Whitey tracks two racy off-the-wall individuals from the marauding Jericho family, which has left Clare to pillage the ranges down south.

Jericho Adelaide Hills Fumé Blanc 2013
$25; 12% alcohol; screw cap; 94 points

Forget those grassy Kiwi Savvy-Beez.  Here’s a wood-aged lovely from Kuitpo fruit.  It’s more like the types you’ll find in the Loire Valley, where all this white Sauvignon business started.

Fermented in old mildly-toasted oak, and left there on yeast lees for months, it has naughty estery reeks of dried banana, fresh mango, and lemony carrot cake.  Its palate is creamy and smooth, with a bright reappearance of that cheeky lemon, which seems to feel the need to come back for an encore. I’m glad it does.  It can play right on – I’ll keep hootin’ and whistlin’.

This is a happy, audacious wine of its own lovely style. It has some of the comforting unction of a top cool-region Chardonnay, but tapers off so slow and gradually into that loooong dry lemony finish it’s not really quite like anything other than a good Loire fumé. Bring me the shellfish: scallops, grilled oysters, prawns, crayfish off the flames … plenty of chilli … goat cheese … crunchy bread and Paris Creek butter … you little beauty!

Jericho Adelaide Hills Syrah 2012
$35; 13% alcohol; Diam cork; 92+++ points

I can’t for the life of me work out why Shiraz grown properly is called Syrah in Australia.  Maybe it started when the dogged Frenchman Dominic Portet commenced making wine in Victoria’s Pyrenees at Taltarni away back in the early ’70s; Mark Shield, the greatest wine scribe of them all, was their sales rep.  Portet thought his wine was more French than our common or garden jammy old Shy Razzz. So he spelled the name the French way and got on with it.

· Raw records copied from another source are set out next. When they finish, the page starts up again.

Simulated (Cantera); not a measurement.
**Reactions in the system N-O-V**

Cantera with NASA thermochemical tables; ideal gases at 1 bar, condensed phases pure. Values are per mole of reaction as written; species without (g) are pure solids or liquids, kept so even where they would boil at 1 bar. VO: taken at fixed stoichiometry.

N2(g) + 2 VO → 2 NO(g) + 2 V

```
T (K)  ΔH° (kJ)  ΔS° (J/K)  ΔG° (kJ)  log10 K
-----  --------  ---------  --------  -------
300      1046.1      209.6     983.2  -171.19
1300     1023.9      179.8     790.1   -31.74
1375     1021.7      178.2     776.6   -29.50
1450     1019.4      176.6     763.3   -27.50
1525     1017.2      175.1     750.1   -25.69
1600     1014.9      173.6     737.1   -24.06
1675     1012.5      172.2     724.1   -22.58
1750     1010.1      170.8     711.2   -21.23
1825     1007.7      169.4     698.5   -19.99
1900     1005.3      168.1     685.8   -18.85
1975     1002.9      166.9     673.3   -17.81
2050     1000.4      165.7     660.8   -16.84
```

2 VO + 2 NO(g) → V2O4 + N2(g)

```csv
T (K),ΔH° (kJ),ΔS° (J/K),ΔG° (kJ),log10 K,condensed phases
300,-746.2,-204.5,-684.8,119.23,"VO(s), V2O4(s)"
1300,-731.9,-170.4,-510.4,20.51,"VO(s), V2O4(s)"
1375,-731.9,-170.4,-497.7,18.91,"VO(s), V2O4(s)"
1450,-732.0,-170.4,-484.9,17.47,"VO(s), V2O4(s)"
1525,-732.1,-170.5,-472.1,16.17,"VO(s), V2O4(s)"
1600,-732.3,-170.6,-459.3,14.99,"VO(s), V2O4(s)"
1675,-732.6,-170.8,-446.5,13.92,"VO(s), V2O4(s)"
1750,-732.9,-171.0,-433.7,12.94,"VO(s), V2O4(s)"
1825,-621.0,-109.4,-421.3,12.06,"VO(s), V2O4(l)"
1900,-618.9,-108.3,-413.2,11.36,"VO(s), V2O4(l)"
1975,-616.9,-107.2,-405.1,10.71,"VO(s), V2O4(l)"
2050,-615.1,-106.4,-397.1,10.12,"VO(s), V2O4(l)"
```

This vineyard’s near Kuitpo, which to me seems as far from the Adelaide Hills as you can get, being just over the ridge from Willunga and all.  Another line drawn by boofheads. This vineyard is like Willunga Tops, just as Mengler Hill, Angaston and Eden Valley is the upland part of the Barossa.

It’s a real neat little honey of a wine: all blackberry vines, nightshade and juniper in the sniff division; svelte and athletic in the feelies; intense whipsnake lithe business in the flavour, and then tannin that’s more dusty matte goanna than shiny snakeness.  And look at that lovely little alcohol number!  It makes the wine more sassy and cheeky in a hissy blue-tongued way; the ideal follow-up to that Fumé. It reminds me of the lower-alcohol reds being made up my end of the Vales at Kangarilla. Or the Best’s Great Western Shiraz which won the Jimmy Watson the year before last.

Cute and sassy now; much better after five years in the dark cool dungeon. Hillsbillies, take note!